Things To Remember While Taking Your Camera On A Hike

Things To Remember While Taking Your Camera On A Hike

I am not photogenic in any sense but I love taking photos of other people and landscapes.

When I was about 12-13, my dad bought me a diary and I used to write what I did every day in that diary. These days, photos have become our diaries. When we see the photos in our Facebook memories, we immediately remember the story behind it. This is the main reason I never miss a chance to snap a group photo or the landscapes on the way.

But it’s not easy to take good photos out there especially when the lighting is beyond our control. I previously shared a few photography tips for hikers so today I thought I’d remind you few things about carrying and taking care of the camera so that you don’t miss a good shot.

Pack the lenses, batteries, tripod, sensors, etc.

If you are expecting a good view on the trail, you better be equipped with your camera gears to snap it at the right moment. A good camera alone is not enough to capture the best shot. You need suitable lenses for the view, maybe a tripod for a still position or even some extra batteries so that your camera is always good to go. For this you need a good quality hiking camera backpack.

However, you don’t need to pack every camera gear you own – it will just make a load on your shoulder. What you can do is take essentials like the wide-angle lens and a regular lens or any other specific lens if you know what kind of shot you are expecting. If you have a steady hand and you’ve taken good portraits with your hand for years, you won’t need a tripod.

But don’t leave your cleaning gears. If by any chance your lenses need immediate cleaning, waiting till you return home can cause a serious spot on it.

Here are a few tips about how to carry camera on a hike:

Keep your camera batteries in a warm and dry place

Many people are unaware of the fact that batteries kept in cold will burn out faster than usual. That’s why it is advised that you carry the batteries in a close, dry pouch where cold breezes can’t get in.

No Liquids on-board

When you have a camera or the camera gears on your backpack, it is best to avoid storing any liquid food or water alongside. Even if you are really careful with packing, things can go sideways and you may end up with a drowning camera lens in your bag.

Take care of the situation immediately

As I’ve said before – if your camera needs cleaning, do it immediately, don’t wait till you reach home.

Also, it is important that you clean the lenses when you are putting the camera back on your backpack. Nothing professional, just wipe it with a brush or a fresh cloth.

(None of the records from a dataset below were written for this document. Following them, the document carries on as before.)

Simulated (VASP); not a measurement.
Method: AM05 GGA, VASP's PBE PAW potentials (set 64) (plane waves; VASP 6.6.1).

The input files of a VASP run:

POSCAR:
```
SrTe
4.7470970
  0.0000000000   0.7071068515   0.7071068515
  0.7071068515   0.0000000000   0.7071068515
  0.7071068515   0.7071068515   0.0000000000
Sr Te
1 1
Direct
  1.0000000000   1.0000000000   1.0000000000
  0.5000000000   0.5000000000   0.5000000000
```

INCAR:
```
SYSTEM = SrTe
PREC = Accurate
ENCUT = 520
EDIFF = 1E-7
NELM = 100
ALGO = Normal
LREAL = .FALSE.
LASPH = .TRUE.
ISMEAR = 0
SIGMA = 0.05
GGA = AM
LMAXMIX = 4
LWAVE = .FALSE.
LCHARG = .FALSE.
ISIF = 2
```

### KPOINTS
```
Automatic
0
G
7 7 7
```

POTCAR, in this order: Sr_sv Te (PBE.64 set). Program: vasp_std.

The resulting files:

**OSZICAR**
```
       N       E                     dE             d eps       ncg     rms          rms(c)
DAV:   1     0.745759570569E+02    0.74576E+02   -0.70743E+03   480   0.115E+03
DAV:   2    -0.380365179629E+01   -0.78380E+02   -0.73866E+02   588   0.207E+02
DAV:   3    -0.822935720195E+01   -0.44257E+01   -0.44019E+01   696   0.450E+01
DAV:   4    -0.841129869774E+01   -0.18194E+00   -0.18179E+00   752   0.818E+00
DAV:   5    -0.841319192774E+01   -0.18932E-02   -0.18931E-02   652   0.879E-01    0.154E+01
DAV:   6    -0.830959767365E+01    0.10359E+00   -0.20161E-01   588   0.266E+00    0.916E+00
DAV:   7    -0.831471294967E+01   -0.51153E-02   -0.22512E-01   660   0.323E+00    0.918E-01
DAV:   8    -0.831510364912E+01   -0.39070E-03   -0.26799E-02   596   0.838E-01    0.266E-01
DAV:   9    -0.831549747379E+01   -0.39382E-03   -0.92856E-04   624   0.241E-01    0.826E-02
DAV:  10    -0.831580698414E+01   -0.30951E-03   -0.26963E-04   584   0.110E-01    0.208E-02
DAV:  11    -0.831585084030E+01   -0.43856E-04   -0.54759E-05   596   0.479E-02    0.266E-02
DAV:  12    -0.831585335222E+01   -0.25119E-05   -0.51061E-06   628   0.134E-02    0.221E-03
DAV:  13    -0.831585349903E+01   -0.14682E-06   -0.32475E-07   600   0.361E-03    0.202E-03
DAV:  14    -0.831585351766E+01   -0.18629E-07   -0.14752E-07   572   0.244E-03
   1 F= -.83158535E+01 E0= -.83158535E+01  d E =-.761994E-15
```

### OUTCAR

Use a tripod, not the branches

If you are expecting shots where you’d need a stable position or planning to snap a good group photo, taking a tripod is the best thing to do.

If you forgot to bring one, just capture with your hand and for a group photo, use your phone’s front camera. But never hang your camera up on a branch or on an unstable position. Your camera is worth more than a group photo that you can take with just your phone.